And Now, A Message From Our Sponsor

Good afternoon. My name is Lisa Nowak, and I was a Mission Specialist on STS-121. For those of you without a degree in physics, that is intelli-speak for "Space Shuttle Pilot." And for those of you in the South, "Space Shuttle Pilot" is a big phrase for "astronaut."

As a woman, I have faced many challenges during my journey to NASA. Racism, sexism, and bigotry have all been obstacles in my road to success that would stop a normal woman. But, I am not a normal woman. I am an exceptional woman!

And like most exceptional women, I prefer an exceptional adult undergarment. That is why I choose Hans Brinker's Leak Pluggers.

Hans Brinker's Leak Pluggers are weight tested to hold up to twenty pounds of urine and feces without leakage. While wearing one of these little miracles, you could conceivably drive non-stop from Texas to Florida, and be dry as a bone as you stalk your prey. They're great for the problem drinker, as well as the busy mother who must juggle screaming children, love triangles, and the perils space travel. I swear by them!

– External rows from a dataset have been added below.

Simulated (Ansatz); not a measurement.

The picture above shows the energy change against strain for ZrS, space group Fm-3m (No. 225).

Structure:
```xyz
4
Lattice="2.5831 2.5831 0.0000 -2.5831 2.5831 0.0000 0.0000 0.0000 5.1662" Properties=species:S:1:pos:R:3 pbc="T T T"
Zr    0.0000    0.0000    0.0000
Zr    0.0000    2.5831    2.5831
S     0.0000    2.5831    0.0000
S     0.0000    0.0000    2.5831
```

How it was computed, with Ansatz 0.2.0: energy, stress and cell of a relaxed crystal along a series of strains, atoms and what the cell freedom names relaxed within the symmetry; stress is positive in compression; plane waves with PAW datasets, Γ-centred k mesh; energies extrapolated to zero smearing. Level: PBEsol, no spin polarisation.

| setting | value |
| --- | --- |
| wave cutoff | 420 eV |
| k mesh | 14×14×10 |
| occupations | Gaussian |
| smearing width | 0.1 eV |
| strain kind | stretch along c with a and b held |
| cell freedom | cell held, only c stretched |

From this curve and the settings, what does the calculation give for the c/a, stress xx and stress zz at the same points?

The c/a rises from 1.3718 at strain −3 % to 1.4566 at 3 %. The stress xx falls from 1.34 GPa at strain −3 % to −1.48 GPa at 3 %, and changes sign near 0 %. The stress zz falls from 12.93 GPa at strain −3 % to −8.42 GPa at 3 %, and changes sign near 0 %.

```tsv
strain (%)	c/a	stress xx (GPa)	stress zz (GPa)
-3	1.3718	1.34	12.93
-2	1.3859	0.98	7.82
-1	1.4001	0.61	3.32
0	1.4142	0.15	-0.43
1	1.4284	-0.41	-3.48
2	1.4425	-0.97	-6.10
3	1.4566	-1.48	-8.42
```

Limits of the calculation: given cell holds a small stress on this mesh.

And, if you order now, Hans Brinker's Leak Pluggers will send you thirty free Cargo-style Leak Pluggers, with plenty of pockets to hold your pepper spray, steel mallet, BB gun, black gloves, folding knife with a 4-inch blade, rubber tubing and trash bags. Wow, what a deal!

With Hans Brinker's Leak Pluggers, I am free to take on the world . . . or at least some hussy who is making the moves on my man. Thank you, Hans Brinker!